By PETER HANCOCK
SPRINGFIELD — Officials from several public-employee groups told state lawmakers Thursday that pension-reform measures enacted in 2010 are patently unfair and possibly illegal.
And in the case of public-school teachers, the relatively new pension structure might soon fall out of compliance with federal regulations, something that could cost taxpayers billions of dollars in the future.
At issue is what's known as the "Tier 2" system, which lawmakers enacted during the 2010 session when the already-beleaguered pension funds were still reeling from additional losses suffered during the Great Recession. Nick Yelverton, legislative director for the Illinois Federation of Teachers, recalled how it was rushed through the General Assembly in about nine hours, with little or no notice to groups that would be affected.
Under that plan, starting in 2011, new employees pay 9 percent of their salary into the pension system, the same as Tier 1 employees. Of that amount, however, only 7 percent is actually used to fund those employees' pensions. The other 2 percent goes to pay down the unfunded liability of the Tier 1 employees.
Tier 2 employees also get smaller benefits. They don't vest in the system until they've worked for 10 years, instead of five. And their annual cost-of-living raises after retirement are capped at either half the previous year's rate of inflation or 3 percent, whichever is less.
"This is unacceptable to our members," Yelverton told members of the House and Senate pension committees during a joint hearing. "We are now starting to see a lot of individuals who you normally wouldn't think would be concerned about retirement security are very much aware of this fact, because they feel like money is being stolen from them that they will never see in retirement, and there's good reason to believe that."
The Tier 2 system applies to all five of the state's pension plans, but there are particular concerns about the state Teachers Retirement System, which covers all Illinois public-school teachers outside the Chicago school district.
With more than 160,000 active members, including more than 41,000 in the Tier 2 system, TRS is the largest of the state's five pension systems and the one that accounts for more than half of the state's estimated $133.6 billion in unfunded pension obligations — the difference between the value of the pension funds and all of the obligations they've accrued to date.
The concern, however, is that Illinois teachers do not participate in Social Security. Federal law allows state and municipal governments to do that, as long as the benefits they pay out are at least equal to what Social Security pays, a law known as the "safe harbor" provision.
But Andrew Bodewes, TRS' legislative director, told the panel that because of the small cost-of-living increases built into Tier 2, those pensions soon are likely to fail to meet the federal adequacy test.

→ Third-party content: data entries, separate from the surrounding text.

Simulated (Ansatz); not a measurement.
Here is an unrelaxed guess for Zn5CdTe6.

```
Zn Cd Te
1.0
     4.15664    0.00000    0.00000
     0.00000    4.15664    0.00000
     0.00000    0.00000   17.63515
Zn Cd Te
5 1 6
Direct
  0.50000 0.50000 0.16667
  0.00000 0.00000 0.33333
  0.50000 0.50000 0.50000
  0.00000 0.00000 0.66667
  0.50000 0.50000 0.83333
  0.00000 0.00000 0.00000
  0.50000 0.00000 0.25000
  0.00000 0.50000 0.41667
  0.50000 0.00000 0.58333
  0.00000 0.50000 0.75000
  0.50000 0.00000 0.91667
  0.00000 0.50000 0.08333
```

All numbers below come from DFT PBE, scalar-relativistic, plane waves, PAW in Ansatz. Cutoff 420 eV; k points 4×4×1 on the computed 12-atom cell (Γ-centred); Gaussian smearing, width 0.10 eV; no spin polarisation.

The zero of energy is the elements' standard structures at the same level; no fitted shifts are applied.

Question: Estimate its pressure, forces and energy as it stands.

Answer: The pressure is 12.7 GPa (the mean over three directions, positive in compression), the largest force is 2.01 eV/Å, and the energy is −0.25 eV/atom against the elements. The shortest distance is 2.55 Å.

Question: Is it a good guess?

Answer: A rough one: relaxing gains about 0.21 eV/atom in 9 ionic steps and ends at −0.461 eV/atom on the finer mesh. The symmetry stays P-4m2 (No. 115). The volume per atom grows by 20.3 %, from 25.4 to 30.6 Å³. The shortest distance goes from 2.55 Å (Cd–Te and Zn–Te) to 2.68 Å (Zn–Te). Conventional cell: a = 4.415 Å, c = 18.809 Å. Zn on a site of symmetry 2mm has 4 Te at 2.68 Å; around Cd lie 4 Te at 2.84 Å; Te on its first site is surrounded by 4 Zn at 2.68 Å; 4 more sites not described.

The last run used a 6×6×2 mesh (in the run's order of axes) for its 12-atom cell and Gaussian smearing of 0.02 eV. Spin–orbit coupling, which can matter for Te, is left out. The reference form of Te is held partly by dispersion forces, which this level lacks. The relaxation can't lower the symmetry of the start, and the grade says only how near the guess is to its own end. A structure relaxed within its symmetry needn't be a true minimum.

"So that means once the Tier 2 teachers are retiring, each and every school district will have to perform a test on that member to see if they get a benefit at least as good as Social Security," he said. "And if they don't, they (the school districts) will have to enroll in Social Security. They'll have to enroll going backwards."
That means school districts would have to make as much as 10 years' worth of back payments into Social Security.
Officials from other pension systems — state universities, municipal employees and downstate firefighters, to name a few — also told lawmakers that the Tier 2 system was making it difficult to attract and retain employees.
There are numerous bills pending in the House Personnel and Pensions Committees to change the Tier 2 structure for various public-employee groups. Rep. Robert Martwick, D-Chicago, said he hopes to work with Gov. J.B. Pritzker's administration to produce some kind of reform legislation this year.